Named by it's date, it's our generation's national horror story. All through history the world has had them. Eve endured the sadness of her first son carrying on the family legacy; Noah's family endured the deluge; the Black Plague; Mongol hoards; Burning of Catholics then Protestants back and forth for a century; World War 1, the Holocaust, Pearl Harbor, the deaths of the Kennedys and now 9-11. We all remember where we were when we heard the news and we sat transfixed in front of the TV unable to look away.
We had just moved into our new home in Willow Grove. Baby Brianna and I were the only ones home and I had taken her to nursery school. A friend called and I couldn't understand what she was saying, she was crying so hard. She made me understand to turn on my TV, America was under attack! I ran to look and got there just in time for the second plane plowing into the tower. My mind covered up what I couldn't believe. A plane - flew into a skyscraper - full of people - and it wasn't an accident. Nah, of course it was an accident. Some poor pilot got way out of control.
Except it wasn't. It really was an intentional act of foreign mad men. I drove frantically to the daycare to get Brianna. I called my family who were out on the road and couldn't come home. I was sure, like the rest of America, that this was war and we were going to die today. I wanted to die with my family around me. But it was not possible for them to get home and so I watched, tears pouring down my face, horrified, all day, with Brianna sitting in her playpen, burbling and playing, in her innocence, not knowing what life changing event was unfolding before our eyes. I don't make fun of George Bush's expression when the secret service man walked into that classroom and whispered in his ear. I felt the same way he did. You can't take it in.
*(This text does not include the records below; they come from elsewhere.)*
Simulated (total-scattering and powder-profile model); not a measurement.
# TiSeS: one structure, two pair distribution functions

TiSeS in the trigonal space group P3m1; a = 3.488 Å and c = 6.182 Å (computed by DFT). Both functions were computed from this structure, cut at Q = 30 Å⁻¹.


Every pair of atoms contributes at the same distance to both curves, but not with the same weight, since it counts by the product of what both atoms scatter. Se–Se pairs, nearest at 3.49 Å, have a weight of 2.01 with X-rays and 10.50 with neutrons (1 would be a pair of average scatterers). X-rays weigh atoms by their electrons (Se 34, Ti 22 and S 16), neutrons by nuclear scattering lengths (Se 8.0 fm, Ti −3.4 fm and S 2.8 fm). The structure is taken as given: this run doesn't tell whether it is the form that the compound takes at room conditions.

She's twelve now and studies history in school. Yes, the kids think 9-11 is terrible. But they can't possibly understand the real horror behind the story. My husband is a Civil War buff. It's his hobby to read about the battles and go to re-enactments. But for those men, it was hell come to life. I read about Pearl Harbor and watched the movie with Ben Affleck but I'm not as moved as was my father in law who lived through it. I'm interested in World War 2 from a historical viewpoint and it does horrify me, but not like it did my parents, or my uncle who was an army private who liberated one of the death camps or my friend Mary who missed being gassed by days. I'm sure the people of the seventeenth century looked back with unbelief at the burnings of religious people who didn't fit the current mold but went on with life where all could worship as they wished.
I know that the real gut wrenching, visceral reaction to 9-11 will fade with each year that passes. I know it will still make future generations shake their heads, not believing that terrorists were allowed to get that close. I know people will specialize in this era in history and play it out over and over like a Civil War enactment.
But for today, for us, it's good to feel the horror and to watch the pictures. It's good to have remembrance services and make the kids sit through lessons or videos. As has been said of World War 2, "Never forget, never forget."